According to a recent report by the First Street Foundation, a nonprofit that advocates “for sea level rise solutions,” flooding and seal level rise has erased nearly $7 billion in value for tristate homeowners since 2005. An interactive map, which can be found at floodiq.com, shows how much certain communities — and specific houses — have lost since then.
According to the map, Baldwin Harbor properties that frequently experience flooding – or are near roads that flood - have dropped in value by $32,142,627 in the last 13 years.
The First Street Foundation said it got its numbers by combining publicly available data, such as tide gauge readings, storm surge predictions and property details from state and county government offices. The nonprofit says home values will continue to drop to sea level rise and storm surges if nothing is done to protect coastal communities.
Baldwin real estate professionals had mixed reactions to the report. Erik Mahler, owner of Mahler Realty, said he did not buy the number reached for Baldwin Harbor. He said the market has rebounded since the 2008 recession and Superstorm Sandy. “We have a strong economy and a booming real estate market,” Mahler said.
Susan Cools, a real estate associate with Sotheby’s International Realty, said she agrees property values in waterside communities have been hit hard in recent years — but she added she’s not sure if the combined loss is as high as $30 million. “It’s only in the last year and a half that we’re starting to see people be comfortable in coastal communities like Baldwin Harbor and south Freeport,” she said. “And for amounts that are reasonable. It has taken us all this time to get back to reasonable numbers for the properties down there.”
Both said potential buyers also have to take things like flood insurance and government regulations into account when looking at homes near the water. “So, if you have high flood insurance and high taxes, they’re going to be buying a house in the lower price range,” Mahler said.
The First Street Foundation encourages residents and elected officials to lobby for flood mitigation projects to protect homes from future sea level rise and storm surges. State Sen. Todd Kaminsky, a Democrat from Long Beach whose district includes part of Baldwin Harbor, said such initiatives are being planned for Baldwin.

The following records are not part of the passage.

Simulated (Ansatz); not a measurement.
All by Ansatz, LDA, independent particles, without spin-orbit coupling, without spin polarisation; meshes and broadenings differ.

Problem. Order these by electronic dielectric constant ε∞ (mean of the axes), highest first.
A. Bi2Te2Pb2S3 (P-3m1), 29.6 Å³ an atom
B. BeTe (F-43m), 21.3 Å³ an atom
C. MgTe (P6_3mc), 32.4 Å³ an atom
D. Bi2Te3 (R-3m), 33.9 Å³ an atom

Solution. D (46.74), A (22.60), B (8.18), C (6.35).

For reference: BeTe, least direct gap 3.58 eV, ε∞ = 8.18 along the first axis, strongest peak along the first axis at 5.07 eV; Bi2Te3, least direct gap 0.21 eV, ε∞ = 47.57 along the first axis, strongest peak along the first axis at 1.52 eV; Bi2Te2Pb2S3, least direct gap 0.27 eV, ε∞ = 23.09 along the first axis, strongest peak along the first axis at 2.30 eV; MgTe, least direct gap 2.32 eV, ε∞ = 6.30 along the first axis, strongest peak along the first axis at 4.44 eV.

He pointed to the Silver Lake Park drainage project as one of the important initiatives being undertaken by the county. A county official said Thursday a community meeting on the project, which seeks to improve drainage in the area, will be held in October. He also stressed the importance of the long sought-after Bay Park outfall pipe, which would reroute sewage away from marshlands in Reynolds Channel in an effort to restore the natural storm barrier.
“These are our communities,” he said. “We’re not going anywhere.”